LOUISVILLE, Ky. — Tuesday was National Pearl Harbor Remembrance Day. For many, it's a time to reflect on our nation's history -- and honor those who sacrificed for our country.
80 years ago on Dec. 7, Pearl Harbor was attacked and more than 2,000 Americans were killed. The very next day, the United States entered World War II.
Dec. 7 became a national holiday of remembrance in 1994, and to this day, flags are flown at half-staff to honor those who served our country.
For the 80th anniversary of Pearl Harbor, the Frazier Museum in downtown Louisville partnered with Honor Flight Bluegrass to host a special program titled “Saluting our Veterans: The 80th Anniversary of Pearl Harbor."
The event allowed community members to gather with people who could share their experiences from that time.
During the event, they paid tribute to one of Kentucky's only living survivors of Pearl Harbor, 100-year-old David Payne from Hardin, Kentucky.
Andy Treinen, President and CEO of the Frazier History Museum said, "It's important to remember how we got here, and the sacrifices of the people who put us in this position."
Most Pearl Harbor and WWII veterans are well in their 90s and above, which makes celebrating and honoring them important now more than ever.

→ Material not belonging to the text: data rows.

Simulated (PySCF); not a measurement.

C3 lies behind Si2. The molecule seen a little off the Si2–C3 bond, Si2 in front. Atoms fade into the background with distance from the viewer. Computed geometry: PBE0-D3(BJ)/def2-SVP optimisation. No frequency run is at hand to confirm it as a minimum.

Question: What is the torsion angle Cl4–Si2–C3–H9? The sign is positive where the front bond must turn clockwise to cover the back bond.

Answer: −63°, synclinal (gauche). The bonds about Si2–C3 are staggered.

A veteran who attended the Frazier event said they remember the newsboys yelling 'extra, extra read all about it' up and down their street when papers reported what happened.
There were military vehicles and artifacts from the war, along with a special story about a selection of world-historical documents that made their way to Kentucky for safe-keeping on Dec. 27, 1941 — two weeks after the bombing of Pearl Harbor.